Complex ordering mixture models

monkysee · April 21, 2024, 9:47pm

Hi there.

I’m hoping to make a more complex set of ordering relations than I think the ordered transform may be prepared to do.

First I’d like to figure out in the forward call for the ordered transform - what exactly is going on - to my understanding we’re subtracting the last column’s value (the largest)? from every other column. I’m not entirely sure how this prevents inbetween reorderings though or entirely what’s going on here but I’m a pymc newbie too.

Ultimately what I’m wanting to do is have a set of Mx2 normal distributions where the following ordering relations exist:

u[m,0] < u[m, 1]
u[m,0] < u[m+1, 0]
u[m,1] < u[m+1,1]

No ordering between u[m, 1] and u[m+1, 0] is guaranteed.

I’m not sure what I should try looking at ordered’s implementation, the general take on potential fields is they won’t work well for this - with this many relationships especially.

class Ordered(Transform):
    name = "ordered"

    def __init__(self, ndim_supp=None):
        if ndim_supp is not None:
            warnings.warn("ndim_supp argument is deprecated and has no effect", FutureWarning)

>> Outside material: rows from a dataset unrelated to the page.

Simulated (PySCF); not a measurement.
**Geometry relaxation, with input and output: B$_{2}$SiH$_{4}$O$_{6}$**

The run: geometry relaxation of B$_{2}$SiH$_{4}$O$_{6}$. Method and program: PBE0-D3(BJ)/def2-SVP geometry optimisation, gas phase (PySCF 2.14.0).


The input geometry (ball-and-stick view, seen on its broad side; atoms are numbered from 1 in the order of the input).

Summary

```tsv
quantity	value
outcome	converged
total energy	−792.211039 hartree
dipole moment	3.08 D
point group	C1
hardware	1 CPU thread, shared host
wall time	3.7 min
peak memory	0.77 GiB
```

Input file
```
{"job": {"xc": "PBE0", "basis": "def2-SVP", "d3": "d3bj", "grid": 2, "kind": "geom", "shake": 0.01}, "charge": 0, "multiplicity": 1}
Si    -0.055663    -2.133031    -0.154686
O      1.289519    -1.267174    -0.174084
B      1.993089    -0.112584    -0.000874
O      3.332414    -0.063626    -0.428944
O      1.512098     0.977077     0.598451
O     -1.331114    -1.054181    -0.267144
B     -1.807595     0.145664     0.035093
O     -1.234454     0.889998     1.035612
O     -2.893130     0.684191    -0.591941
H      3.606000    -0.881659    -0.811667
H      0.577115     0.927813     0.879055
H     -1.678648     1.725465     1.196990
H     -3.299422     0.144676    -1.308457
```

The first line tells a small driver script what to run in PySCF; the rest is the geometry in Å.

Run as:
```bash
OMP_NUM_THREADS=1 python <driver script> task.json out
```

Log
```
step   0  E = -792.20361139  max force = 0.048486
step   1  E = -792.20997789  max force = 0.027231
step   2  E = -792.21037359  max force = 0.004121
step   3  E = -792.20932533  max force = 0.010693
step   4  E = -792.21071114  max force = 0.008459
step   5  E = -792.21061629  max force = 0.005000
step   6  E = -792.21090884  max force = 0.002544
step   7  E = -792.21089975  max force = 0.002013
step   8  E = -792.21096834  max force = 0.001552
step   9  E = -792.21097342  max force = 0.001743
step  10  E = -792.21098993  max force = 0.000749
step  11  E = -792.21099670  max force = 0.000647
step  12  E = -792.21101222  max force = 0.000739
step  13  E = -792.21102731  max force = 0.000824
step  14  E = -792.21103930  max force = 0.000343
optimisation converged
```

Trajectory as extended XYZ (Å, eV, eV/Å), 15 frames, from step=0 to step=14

    def backward(self, value, *inputs):
        x = pt.zeros(value.shape)
        x = pt.set_subtensor(x[..., 0], value[..., 0])
        x = pt.set_subtensor(x[..., 1:], pt.exp(value[..., 1:]))
        return pt.cumsum(x, axis=-1)

    def forward(self, value, *inputs):
        y = pt.zeros(value.shape)
        y = pt.set_subtensor(y[..., 0], value[..., 0])
        y = pt.set_subtensor(y[..., 1:], pt.log(value[..., 1:] - value[..., :-1]))
        return y

    def log_jac_det(self, value, *inputs):
        return pt.sum(value[..., 1:], axis=-1)

ricardoV94 · April 22, 2024, 7:59am

The backward pass is the one that ensures you get ordered draws from unconstrained draws. The forward takes you from the constrained to the unconstrained

monkysee · April 24, 2024, 6:45am

ok so forwards recovers the values from the cumsum by taking the difference between neighbos - not sure how I missed that but I think some others have. It’s tight code though.

The fun bit is we exp everything but the top left entry in each of the values submatrix.

Will pymc deal with a 2d shape of RV tensors or will I need to reshape it back/forth from a 2d version?

It looks like what I will want to do is cumsum up all of (in the 2d interpretation of the subtensor… tiles) - column 0, then add that to column 1. There I realize I have a few different things I can do or rather nothing works in exactly the desired way - cumsum column 1, and leave that value alone - or take cumsum of column 1 and cumsum across the rows. It probably makes the most sense to cumsum just column 0 and add it to the exp(value[…]) of column 1 (no cumsum)… ah but then it really seems like there’s no ordering preserved between the column 1 rv and the next row’s column 0.

So like (if 2d subtensor shapes are allowed)

x_r = cumsum(x, axis=-2)
x_r[..., :, 1] = 0
x_c = cumsum(x, axis=-1)

fwdresult  = x_r + x_c

should satisfy:
u[m,0] < u[m, 1]
u[m,0] < u[m+1, 0]

But I don’t get:
u[m,1] < u[m+1,1]

fwdresult = cumsum(x, axis=-1)

Should satisfy
u[m,0] < u[m+1, 0]
u[m,1] < u[m+1,1]

But I don’t get:

u[m,0] < u[m, 1]

Seems like there is one more trick to get that 3rd relation but I only see adding the same count of exp(value) terms to both the u[m, 1] entry and the u[m+1, 0] entry so they’d be basically same neighborhood.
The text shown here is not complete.